Peace organisations PAX and Stop Wapenhandel and the Dutch Section of the International Commission of Jurists (NJCM) are investigating legal steps in relation to the delivery of Dutch patrol vessels to Libya. In 2016, one of those ships was used in a violent action against a boat carrying refugees, during which at least four people died.
In 2012 and 2013, Damen Shipyards, a Dutch shipbuilder, delivered eight patrol vessels to the Libyan navy. The Dutch government allowed these vessels to be transported without an arms trade license, because they supposedly did not have military characteristics. In 2014, Damen wanted to arm the ships nonetheless, but it did not obtain permission from the government to do so. This decision was in line with the UN arms embargo that has been in place for Libya since 2011 because of the ongoing civil war.

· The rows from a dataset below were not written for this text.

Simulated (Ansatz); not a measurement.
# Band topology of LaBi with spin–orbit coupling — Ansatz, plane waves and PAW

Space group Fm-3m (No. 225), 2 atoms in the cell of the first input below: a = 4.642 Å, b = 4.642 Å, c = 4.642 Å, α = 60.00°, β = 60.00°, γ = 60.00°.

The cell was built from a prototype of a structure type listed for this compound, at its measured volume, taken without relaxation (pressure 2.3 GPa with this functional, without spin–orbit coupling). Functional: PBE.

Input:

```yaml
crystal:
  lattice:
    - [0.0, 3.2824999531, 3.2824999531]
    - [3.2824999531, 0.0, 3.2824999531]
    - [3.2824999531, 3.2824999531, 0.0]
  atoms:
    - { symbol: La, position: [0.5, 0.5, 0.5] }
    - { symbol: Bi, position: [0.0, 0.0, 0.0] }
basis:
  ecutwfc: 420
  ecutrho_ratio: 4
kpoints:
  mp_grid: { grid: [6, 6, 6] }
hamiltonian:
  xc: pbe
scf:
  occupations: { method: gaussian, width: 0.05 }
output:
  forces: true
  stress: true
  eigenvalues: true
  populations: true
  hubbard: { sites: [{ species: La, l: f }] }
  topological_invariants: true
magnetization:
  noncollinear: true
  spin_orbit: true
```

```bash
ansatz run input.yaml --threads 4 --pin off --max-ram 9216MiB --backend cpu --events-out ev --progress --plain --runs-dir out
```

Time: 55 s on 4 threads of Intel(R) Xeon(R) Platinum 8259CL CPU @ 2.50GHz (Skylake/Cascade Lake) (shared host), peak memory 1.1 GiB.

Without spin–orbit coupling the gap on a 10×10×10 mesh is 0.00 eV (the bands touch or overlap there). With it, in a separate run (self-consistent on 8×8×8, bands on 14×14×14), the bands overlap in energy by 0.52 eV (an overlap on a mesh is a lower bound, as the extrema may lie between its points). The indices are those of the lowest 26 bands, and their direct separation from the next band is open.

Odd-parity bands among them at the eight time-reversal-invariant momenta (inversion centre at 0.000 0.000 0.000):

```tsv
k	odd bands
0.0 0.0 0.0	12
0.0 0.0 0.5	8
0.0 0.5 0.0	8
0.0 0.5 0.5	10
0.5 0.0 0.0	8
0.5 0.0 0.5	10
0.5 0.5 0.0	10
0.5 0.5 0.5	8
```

Video footage has now shown that at least one of the vessels delivered by Damen has been armed after all, and that this has been used with deadly consequences. The peace and human rights organisations are investigating what the responsibilities of the Dutch government and Damen are in this regard, and are considering a possible legal case.
PAX, Stop Wapenhandel and the NJCM have instigated legal cases before about arms trade export to Egypt. The premise of these cases was the human rights procedure that the Dutch government has to follow when handing out licenses for arms trade exports. Back then, the organisations were of the opinion that the procedure in those instances had not been carried out up to standards. This is also doubted by the organisations in relation to the delivery to Libya.